Mo' Money's problems are headed for Capitol Hill. Congress will take up the issue of tax preparation complaints in a subcommittee hearing Thursday morning.

Mo' Money Tax Preparation is expected to be the focus of the hearing. 12 On Your Side Investigates has been looking into Mo' Money complaints since February.

Congressman Bobby Scott requested this hearing. Two officials with the Internal Revenue Service have been asked to testify.

The U.S. House Judiciary Committee's subcommittee on crime, terrorism, and homeland security will engage in an oversight hearing on identity theft and income tax preparation.

"There will be a hearing on Thursday," said Steven Cohen (D-TN). "I think it's fraud. And nobody should be... that's an awful thing, that people did not get their tax returns."

Memphis Democrat Steve Cohen is one of two congressman who requested the hearing after a long list of complaints that stretched several months, all centered around Mo' Money Taxes.

"It's worthless," said one client. "Woman at the bank told me it don't even exist."

Some customers got bogus tax refund checks. Some got nothing at all. Some found personal records tossed in the dumpster outside the building.

Eventually, in April, IRS criminal investigators seized property from Mo' Money headquarters — though CEO and founder Markey Granberry said he invited them over.

Thursday's hearing on Capitol Hill is a general discussion of the tax preparation issue, But Cohen said Mo' Money will be a topic of conversation.

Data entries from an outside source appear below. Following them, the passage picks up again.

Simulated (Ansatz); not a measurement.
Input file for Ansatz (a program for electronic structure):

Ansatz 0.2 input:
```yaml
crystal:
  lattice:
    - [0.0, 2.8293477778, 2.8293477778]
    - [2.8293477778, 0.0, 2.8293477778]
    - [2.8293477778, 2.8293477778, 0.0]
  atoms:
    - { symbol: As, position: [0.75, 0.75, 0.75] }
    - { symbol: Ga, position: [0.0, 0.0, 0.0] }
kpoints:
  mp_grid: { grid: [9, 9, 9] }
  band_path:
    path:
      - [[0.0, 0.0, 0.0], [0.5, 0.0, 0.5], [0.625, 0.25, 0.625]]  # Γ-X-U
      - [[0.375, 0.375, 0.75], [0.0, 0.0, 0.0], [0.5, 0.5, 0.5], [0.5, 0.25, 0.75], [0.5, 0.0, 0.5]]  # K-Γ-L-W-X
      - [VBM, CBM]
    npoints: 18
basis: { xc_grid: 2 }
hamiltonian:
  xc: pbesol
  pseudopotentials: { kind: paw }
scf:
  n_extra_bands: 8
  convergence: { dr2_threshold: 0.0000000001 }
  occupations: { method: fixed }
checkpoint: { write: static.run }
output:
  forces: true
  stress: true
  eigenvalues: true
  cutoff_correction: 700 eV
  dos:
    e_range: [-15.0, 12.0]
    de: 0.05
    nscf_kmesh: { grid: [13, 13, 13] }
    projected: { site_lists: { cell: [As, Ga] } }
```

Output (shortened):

"Possibly had some questions, we don't know if there's illegalities or not, but that's something the justice department or somebody may be looking into," said Cohen.

Mo' Money's owner told a Memphis TV station this week that he is not a thief and hasn't committed any crime.

He blamed all the refund issues on the processor and software company that helped him issue the checks.

Thursday's hearing begins at 9:45 a.m. in room 2141 of the Rayburn House Office Building in Washington, D.C.